The Problem With Fairness
When one of my three children comes to me and says, “My
brother got an ice cream I want one too,” like any mother I would like to be
fair and give them an ice cream. But what if there is no more ice cream? What
if all of the ice cream stores went out of business last night? What if the
child did not eat their supper? What if the child asking for the ice cream just
punched his brother and provoked a fight?
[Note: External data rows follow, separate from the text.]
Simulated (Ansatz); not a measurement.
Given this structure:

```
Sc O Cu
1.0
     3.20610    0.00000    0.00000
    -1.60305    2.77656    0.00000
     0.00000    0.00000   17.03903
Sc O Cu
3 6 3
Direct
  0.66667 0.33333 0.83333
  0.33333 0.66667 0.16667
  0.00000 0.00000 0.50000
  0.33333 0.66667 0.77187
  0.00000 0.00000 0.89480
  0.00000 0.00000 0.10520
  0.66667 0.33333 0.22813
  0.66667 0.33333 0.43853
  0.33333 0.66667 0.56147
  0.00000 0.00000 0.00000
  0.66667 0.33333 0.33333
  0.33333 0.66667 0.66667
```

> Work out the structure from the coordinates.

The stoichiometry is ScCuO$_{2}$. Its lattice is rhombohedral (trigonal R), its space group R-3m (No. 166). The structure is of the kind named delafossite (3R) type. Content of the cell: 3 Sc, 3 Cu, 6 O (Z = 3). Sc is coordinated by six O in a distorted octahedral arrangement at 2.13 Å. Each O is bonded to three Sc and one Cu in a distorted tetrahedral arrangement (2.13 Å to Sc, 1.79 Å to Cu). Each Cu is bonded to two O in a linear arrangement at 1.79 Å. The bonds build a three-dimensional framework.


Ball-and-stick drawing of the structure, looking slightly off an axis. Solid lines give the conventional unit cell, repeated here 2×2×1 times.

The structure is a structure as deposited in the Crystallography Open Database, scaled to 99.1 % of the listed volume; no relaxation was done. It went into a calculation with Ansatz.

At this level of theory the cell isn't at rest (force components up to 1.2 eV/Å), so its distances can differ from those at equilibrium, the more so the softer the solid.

There are any number of reasons why it may not be the right
thing, or the convenient thing or the best thing to give this child ice cream
right now. If I have raised my child with the expectation that fairness will
prevail I have now set myself up for failure as a parent and I have set up my
child for failure in life.
Life Is Not Fair
I believe it is an important life lesson to teach my
children that life is not fair. No savior is coming on a white horse to save
them from the realities that they face. People get sick and there is nothing
fair about it. People die. Pets die. Sometimes another child gets the ice cream,
and you don’t get any. You may lose a contest to someone who did not deserve to
win. Life is not fair. Get over it.
You will recover faster and live better if you expect things
to be mostly unfair. If you choose to live life with a positive attitude but do
not expect others to reciprocate you will be better off. This is an attitude
that allows you to continue to have peace in a world full of unrest and
injustices. We can’t control the world or the people in it. We can’t make
people be fair. We can only control our own attitude.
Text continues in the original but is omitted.